Songs brief on RadioSASS.com

David Watts Barton The Sacramento Bee

If a defining feature of our time is too much information and too little time, then perhaps what the world needs now is a good, old-fashioned, two-minute pop record.

So argues George Gimarc, a veteran radio programmer in Dallas who is beta-testing an Internet version of what he says will change the way we listen to the radio – whether online, off a satellite or over the public airwaves.

“There used to be a 2:30 (time) barrier that artists were limited to,” he says. “But pop got fat.”

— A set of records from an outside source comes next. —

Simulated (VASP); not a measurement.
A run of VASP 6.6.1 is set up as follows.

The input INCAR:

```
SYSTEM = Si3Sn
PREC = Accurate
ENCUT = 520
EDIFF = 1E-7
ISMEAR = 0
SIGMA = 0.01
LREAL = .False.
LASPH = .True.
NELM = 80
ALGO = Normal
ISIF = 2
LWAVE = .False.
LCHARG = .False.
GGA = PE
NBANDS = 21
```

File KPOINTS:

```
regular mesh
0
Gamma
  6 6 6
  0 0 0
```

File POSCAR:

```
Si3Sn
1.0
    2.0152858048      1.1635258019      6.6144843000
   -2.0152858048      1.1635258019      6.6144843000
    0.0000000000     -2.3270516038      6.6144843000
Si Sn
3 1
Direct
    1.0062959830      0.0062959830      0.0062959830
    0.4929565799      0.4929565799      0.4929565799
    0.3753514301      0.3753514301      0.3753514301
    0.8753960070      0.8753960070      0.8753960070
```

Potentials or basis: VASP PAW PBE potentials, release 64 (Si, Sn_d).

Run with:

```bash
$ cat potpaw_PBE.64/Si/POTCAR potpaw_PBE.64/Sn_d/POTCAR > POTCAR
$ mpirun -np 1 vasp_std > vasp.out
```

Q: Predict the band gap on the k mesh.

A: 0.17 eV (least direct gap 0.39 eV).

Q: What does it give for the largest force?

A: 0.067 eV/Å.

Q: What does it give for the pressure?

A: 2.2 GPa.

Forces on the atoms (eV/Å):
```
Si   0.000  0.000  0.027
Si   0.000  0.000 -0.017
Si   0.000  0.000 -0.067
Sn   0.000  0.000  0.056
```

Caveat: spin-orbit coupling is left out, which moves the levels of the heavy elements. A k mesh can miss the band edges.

Gimarc’s solution is RadioSASS, which will air what he calls a new radio “protocol” that cuts popular hits down to size: an average of two minutes per song. (The SASS stands for Short Attention Span System.)

“I watched how people listened to the radio, or their iPods, and found that people were punching from station to station about two minutes into each song,” he says.

“They (radio consultants) used to tell us that people changed because they didn’t like the songs, but I found that people would invariably say, ‘I just wanted to see what else was on.’ It was two verses in, when the big guitar solo came on.

“We are in such a high-speed society, we’re ready for the next one.”

Though Gimarc has been working on RadioSASS for seven years, he still hasn’t found a station “willing to go first.”

But he has edited down about 1,500 songs already, and says he has a team of seven “musician-editors” standing by for his first client.

Listening to the two hours of sample programming at radioSASS.com is a disorienting, but not unpleasant, experience.

Gimarc has little trouble trimming excess choruses and refrains from such songs as “Build Me Up Buttercup” by the Foundations and “I Feel the Earth Move” by Carole King. On the other hand, just as you’re getting into the percolating groove of Stevie Wonder’s “Boogie On Reggae Woman,” it’s over.

But there are some classics he says he won’t touch.

“I won’t do (Queen’s) ‘Bohemian Rhapsody’ or (Led Zeppelin’s) ‘Stairway to Heaven’,” Gimarc says.

Apparently, even in our efficiency-obsessed culture, some things remain sacred.